Clampdown on T&Cs that are longer than Shakespeare’s Hamlet

1st March 2016


The Business Secretary today opens consultation to tackle overly lengthy, confusing or misleading terms & conditions when customers buy all kinds of products and services.

Sajid Javid announced the Government will be looking at ways in which T&Cs can be made more user-friendly and considering proposals to introduce fines for unfair terms.

In September 2015, Which? carried out research that looked at the terms and conditions for car and travel insurance. Some of the longest were over 38,000 words, longer than Shakespeare’s Hamlet and Romeo and Juliet.

It found that nine in ten (90%) people have agreed to terms and conditions when buying a product or service online in the last year, but only 16% say they always read them.

The most common reason people give for not reading is is that they are too long (65%), while four in ten (38%) say it’s too hard to find the important pieces of information and a third (33%) think they’re too confusing.

The Department for Business, Innovation and Skills (BIS) is asking consumers who have experienced issues when consulting their terms and conditions to respond to the Call for Evidence.

In addition to this, the government hopes to support consumers by reducing the risk of any ‘nasty surprises’ hidden within opaque or lengthy T&Cs. This could include being tied into long contracts or facing demands for the payment of unexpected fees.

Business Secretary Sajid Javid says: “It seems like everything we buy these days comes with the line ‘Terms and Conditions apply’. “Whether it’s a train ticket, car insurance or downloading an app, we are faced with pages of small print that is difficult to navigate through.

“If terms and conditions were clearer, and easier to navigate consumers would be able to easily consult them and make better informed choices before buying a product.

“It would make similar products easier to compare, increasing competition which could inevitably drive prices down for consumers.

Which? executive director, Richard Lloyd, says: “Consumers shouldn’t have to read endless pages of baffling jargon just to ensure there are no nasty surprises hidden away in the terms and conditions.

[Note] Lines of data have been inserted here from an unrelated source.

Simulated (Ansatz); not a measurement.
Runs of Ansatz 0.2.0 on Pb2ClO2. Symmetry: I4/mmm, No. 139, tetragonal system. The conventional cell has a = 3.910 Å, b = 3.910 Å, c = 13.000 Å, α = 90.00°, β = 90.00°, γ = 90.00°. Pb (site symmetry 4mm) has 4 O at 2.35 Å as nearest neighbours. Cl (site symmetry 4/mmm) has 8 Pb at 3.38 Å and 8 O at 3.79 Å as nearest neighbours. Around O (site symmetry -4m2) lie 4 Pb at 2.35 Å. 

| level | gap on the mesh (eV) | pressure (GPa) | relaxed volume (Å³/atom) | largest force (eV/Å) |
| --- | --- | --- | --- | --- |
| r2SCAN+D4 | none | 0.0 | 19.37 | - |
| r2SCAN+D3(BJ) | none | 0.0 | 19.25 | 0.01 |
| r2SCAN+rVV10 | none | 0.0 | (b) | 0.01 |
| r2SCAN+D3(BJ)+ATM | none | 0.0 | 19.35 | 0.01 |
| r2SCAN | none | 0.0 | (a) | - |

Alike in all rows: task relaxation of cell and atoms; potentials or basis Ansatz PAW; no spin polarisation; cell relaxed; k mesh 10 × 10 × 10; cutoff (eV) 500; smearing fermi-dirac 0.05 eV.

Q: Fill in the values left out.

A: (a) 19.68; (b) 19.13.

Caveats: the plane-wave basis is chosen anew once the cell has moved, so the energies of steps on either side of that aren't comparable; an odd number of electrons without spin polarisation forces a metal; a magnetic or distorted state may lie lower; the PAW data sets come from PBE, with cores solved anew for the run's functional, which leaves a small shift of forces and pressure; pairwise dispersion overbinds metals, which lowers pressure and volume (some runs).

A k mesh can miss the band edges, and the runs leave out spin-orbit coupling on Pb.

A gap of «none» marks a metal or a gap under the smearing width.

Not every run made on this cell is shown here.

We will be working with industry and the government to test how T&Cs are presented, particularly online and on mobile devices, to help ensure they work better for consumers.

“As part of the Call for Evidence the government is also seeking views on the creation of a power to apply civil fines to businesses who do not comply with consumer protection rules in this area.

“The power to fine non-compliant businesses would deter future breaches and strengthen fair competition.”